Tag Archives: Romans 7

Is Sola Scriptura Enough to Understand Paul?

Apostle-PaulIs the Torah to be considered as a dead husband that nobody liked anyway? This is the way many Christians interpret Romans 7:1-6: “For the woman who has a husband is bound by the law to her husband as long as he lives. But if the husband dies she is released from the law of her husband” (verse 2 of Romans 7:1-6). Paul refers to an ancient halachah (principle of the law) to illustrate his new relationship to the Torah because of his faith in Jesus. But one question is never asked when studying Romans 7:1-6. And it is only when the full impact of Paul’s Jewish heritage is understood in light of his entire teaching concerning the believer’s response to the Torah that this question can be carefully considered. Nonetheless, we must ask: Was Paul speaking about the death of the Torah or was he referring to the death of the flesh? Is the Torah, for Paul, a dead husband?

Brad H. Young
“Is Paul Against the Law?”

Dr. Roy Blizzard promoted this article on his Facebook page, and since I’ve read both Blizzard and Young in the past, I was interested in seeing how their perspectives have developed.

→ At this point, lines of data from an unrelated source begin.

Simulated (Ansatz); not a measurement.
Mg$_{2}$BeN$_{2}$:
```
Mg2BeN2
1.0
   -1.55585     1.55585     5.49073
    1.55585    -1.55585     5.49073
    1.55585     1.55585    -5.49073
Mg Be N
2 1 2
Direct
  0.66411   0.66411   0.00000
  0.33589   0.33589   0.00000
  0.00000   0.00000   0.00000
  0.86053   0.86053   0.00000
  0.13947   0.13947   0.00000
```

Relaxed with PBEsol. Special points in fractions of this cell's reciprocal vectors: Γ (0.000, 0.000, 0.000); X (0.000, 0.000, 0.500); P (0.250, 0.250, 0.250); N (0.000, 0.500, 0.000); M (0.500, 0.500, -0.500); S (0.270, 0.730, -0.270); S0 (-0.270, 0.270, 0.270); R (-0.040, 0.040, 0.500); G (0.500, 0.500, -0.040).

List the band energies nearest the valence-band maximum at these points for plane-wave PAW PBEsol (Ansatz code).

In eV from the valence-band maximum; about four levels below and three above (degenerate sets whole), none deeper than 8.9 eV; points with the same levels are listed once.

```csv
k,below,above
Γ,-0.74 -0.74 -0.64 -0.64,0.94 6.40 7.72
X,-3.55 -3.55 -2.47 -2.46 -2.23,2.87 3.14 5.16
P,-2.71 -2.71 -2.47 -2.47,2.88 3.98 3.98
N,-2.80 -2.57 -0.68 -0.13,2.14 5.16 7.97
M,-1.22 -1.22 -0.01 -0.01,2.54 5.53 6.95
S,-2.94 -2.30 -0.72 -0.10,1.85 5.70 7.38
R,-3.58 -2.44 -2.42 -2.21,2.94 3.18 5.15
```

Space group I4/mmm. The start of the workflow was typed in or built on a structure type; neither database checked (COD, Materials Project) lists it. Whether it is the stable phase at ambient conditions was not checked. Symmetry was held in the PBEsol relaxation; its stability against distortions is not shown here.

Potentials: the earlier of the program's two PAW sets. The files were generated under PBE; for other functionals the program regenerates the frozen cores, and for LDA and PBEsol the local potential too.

What I read made me think of how I recently brought up the issue of sola scriptura in relation to a presentation given by Pastor Steve Lawson at John MacArthur’s Strange Fire conference last October.

I found myself wondering if sola scriptura as offered by Lawson would match up with how Young is interpreting Paul in Romans 7.

To interpret Paul correctly on this passage, it is first imperative to recognize that the saying, “when a person dies he is free from the law and the commandments” (kivan shemet adam naaseh chofshi men hatorah vehamitzvot), was a well-known concept in halachah, which probably was almost proverbial in ancient Jewish thought (b. Nidah 61b and parallels). When Paul says that he is writing to those who know the law (Romans 7:1), it is clear that he speaks concerning a practice of halachah with which the Jews in the congregation of Rome would be quite familiar. The marriage laws concerning a woman and her husband would also be fairly well known. Of interest to the issue is the fact that Rabban Gamaliel the Elder, who according to Luke was the teacher of Paul in his early days as a student in Jerusalem, addressed questions relating to these laws in the Mishnah. Gamaliel the Elder taught that a woman is free to remarry even if only one witness gives testimony that her husband had died (m.Yeb. 16:7). Scholars have noted that the passage in Romans 7:1-6 might well betray the influence of Paul’s teacher Gamaliel. While the similarity between Paul and Gamaliel on this point of halachah should not be denied, it is also true that such teachings were probably common knowledge to Jewish men and women who lived pious lives according to their devout faith. Paul could have been acquainted with this principle from many sources, including Gamaliel the Elder.

-Young, ibid

sola scripturaI tried to choose the most representative paragraph in Young’s brief article to illustrate that a thorough understanding of not only scripture but of Judaism (or the various Judaisms) as it (they) existed during Paul’s lifetime is absolutely essential to correctly understanding Paul. Without addressing the complete social, religious, historical, national context in which Paul was writing, plus his education and as much of his “psychology” as we can apprehend after all this time, we are quite likely to get Paul wrong and, as a result, construct completely erroneous theologies, doctrines, and dogmas based on our misunderstanding, all the while believing we are standing on the rock-solid foundation of “sola scriptura.”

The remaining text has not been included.